2015 GSA Annual Meeting in Baltimore, Maryland, USA (1-4 November 2015)

Paper No. 22-11
Presentation Time: 10:50 AM


KHAN, Shuhab1, OKYAY, Unal2, AHMAD, Laeiq3 and SHAH, Mohammad Tahir3, (1)Department of Earth and Atmospheric Sciences, University of Houston, Houston, TX 77204, (2)Earth & Atmospheric Sciences, University of Houston, 4800 Calhoun Rd, Houston, TX 77204, (3)National Centre of Excellence in Geology, University of Peshawar, Peshawar, 25120, Pakistan, sdkhan@uh.edu

Our ongoing research is integrating high resolution hyperspectral data in visible near-infrared and shortwave-infrared wavelengths, and high resolution terrestrial laser scanning (TLS) for the study of geological outcrops. Ground-based hyperspectral sensors could scan the objects at close range, thus provide very high spatial resolution (millimeters to centimeters) with the potential to characterize rocks and minerals with great precision. Several case studies demonstrating successful use of TLS and hyperspectral data will be presented.
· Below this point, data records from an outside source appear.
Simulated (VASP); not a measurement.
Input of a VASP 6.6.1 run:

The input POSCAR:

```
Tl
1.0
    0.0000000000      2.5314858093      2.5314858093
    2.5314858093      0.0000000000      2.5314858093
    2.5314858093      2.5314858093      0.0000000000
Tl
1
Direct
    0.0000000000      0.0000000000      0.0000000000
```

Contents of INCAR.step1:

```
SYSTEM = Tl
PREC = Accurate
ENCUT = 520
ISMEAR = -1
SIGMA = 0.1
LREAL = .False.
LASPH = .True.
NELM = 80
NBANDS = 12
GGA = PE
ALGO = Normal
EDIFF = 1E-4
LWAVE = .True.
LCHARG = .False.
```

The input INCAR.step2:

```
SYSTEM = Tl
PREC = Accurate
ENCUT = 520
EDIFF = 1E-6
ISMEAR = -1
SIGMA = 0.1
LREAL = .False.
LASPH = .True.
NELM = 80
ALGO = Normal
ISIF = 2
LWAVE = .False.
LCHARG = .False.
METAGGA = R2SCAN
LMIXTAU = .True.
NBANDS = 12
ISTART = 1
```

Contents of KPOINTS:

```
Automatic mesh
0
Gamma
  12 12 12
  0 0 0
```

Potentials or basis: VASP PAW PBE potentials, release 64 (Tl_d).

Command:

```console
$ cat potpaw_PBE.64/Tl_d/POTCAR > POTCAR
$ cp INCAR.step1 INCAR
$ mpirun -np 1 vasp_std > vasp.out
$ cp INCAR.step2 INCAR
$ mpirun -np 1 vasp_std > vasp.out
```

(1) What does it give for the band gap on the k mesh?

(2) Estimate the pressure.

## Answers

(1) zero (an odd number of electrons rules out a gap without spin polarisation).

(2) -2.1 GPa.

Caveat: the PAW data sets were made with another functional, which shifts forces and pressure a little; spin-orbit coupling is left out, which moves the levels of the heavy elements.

For one such study, a couple of mineral alteration zones with gold mineralization are identified using multispectral remote sensing data. These alteration zones are associated with sulphide mineralization in quartz veins in volcanic, metavolcanic, and dioritic rocks near Shyok Suture Zone in northern areas of Pakistan. Representative samples from the alteration zones are collected and analyzed. The reflectance spectra of the rock samples are obtained by a spectroradiometer, samples are also scanned using the Specim visible-near infrared and shortwave infrared hyperspectral sensors in the laboratory. Subsequently, the data are evaluated in an empirical framework. Comparison of reflectance spectroscopy and imaging spectroscopy data provide a method for evaluating presence and spatial distribution of minerals in the rock samples with high resolution. The minimum noise fraction transformation and spectral angle mapper algorithms have been employed for evaluation of high-resolution imaging spectroscopy data. Dominant minerals in the alteration zone include malachite, azurite, pyrite and chalcopyrite. Remote sensing results are confirmed by Quantitative Evaluation of Minerals by SCANning electron microscopy (QEMSCAN). Geochemical analysis of samples for gold concentrations show promising results with gold concentration up to 90 ppm. Further work is in progress to evaluate economic feasibility of these sites and to locate more mineralization zones.